Timestamps: 05:55–08:46
- Brian Fuhrer acknowledges “out of home” expansion but says it’s not driving the massive jumps some expect.
- For example, out of home viewership contributed 45% of the record NFL Thanksgiving Day ratings vs. 38% the previous year for similar games—a meaningful but not radical increase.
- The main driver for the Thanksgiving NFL ratings was the quality of the matchups and closeness of the games—what Fuhrer calls “lightning in a bottle.”
"It was lightning in a bottle. All the games were close...Tremendous games and tremendous coverage."
— Brian Fuhrer (07:56)
3. The Streaming Effect & Demographic Shifts
Timestamps: 08:46–12:52
- Streaming platforms like Peacock are contributing meaningful new audiences, especially among younger and more female demographics.
- Network simulcasts (breaking out of purely linear TV) see legitimate usage, not just as an afterthought.
- While Fuhrer can't give precise percentages, he confirms streaming now makes up “north of” the 2–3% it used to—particularly notable among the 18–34 set.

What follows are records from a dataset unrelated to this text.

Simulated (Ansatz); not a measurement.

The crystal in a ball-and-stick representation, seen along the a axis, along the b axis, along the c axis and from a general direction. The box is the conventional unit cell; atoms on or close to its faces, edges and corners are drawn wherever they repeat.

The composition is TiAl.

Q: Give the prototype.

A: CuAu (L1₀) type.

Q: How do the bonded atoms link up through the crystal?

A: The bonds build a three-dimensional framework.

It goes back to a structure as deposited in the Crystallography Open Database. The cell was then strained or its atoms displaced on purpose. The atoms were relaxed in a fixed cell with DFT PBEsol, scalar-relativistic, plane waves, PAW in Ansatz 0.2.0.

- Sports leagues—especially the NFL—are incentivized to embrace and encourage this shift.
"They’re exposing their content and the games to much younger audiences in ways that they want to consume it."
— Brian Fuhrer (12:52)
4. Methodological Anxiety & Comparability Across Years
Timestamps: 12:52–18:14
- There’s ongoing industry tension regarding how much change in audience measurement methodology affects "record-breaking" headlines.
- NFL leadership and others still push back on Nielsen, wanting even better co-viewing data (e.g., tracking parties/groups more accurately).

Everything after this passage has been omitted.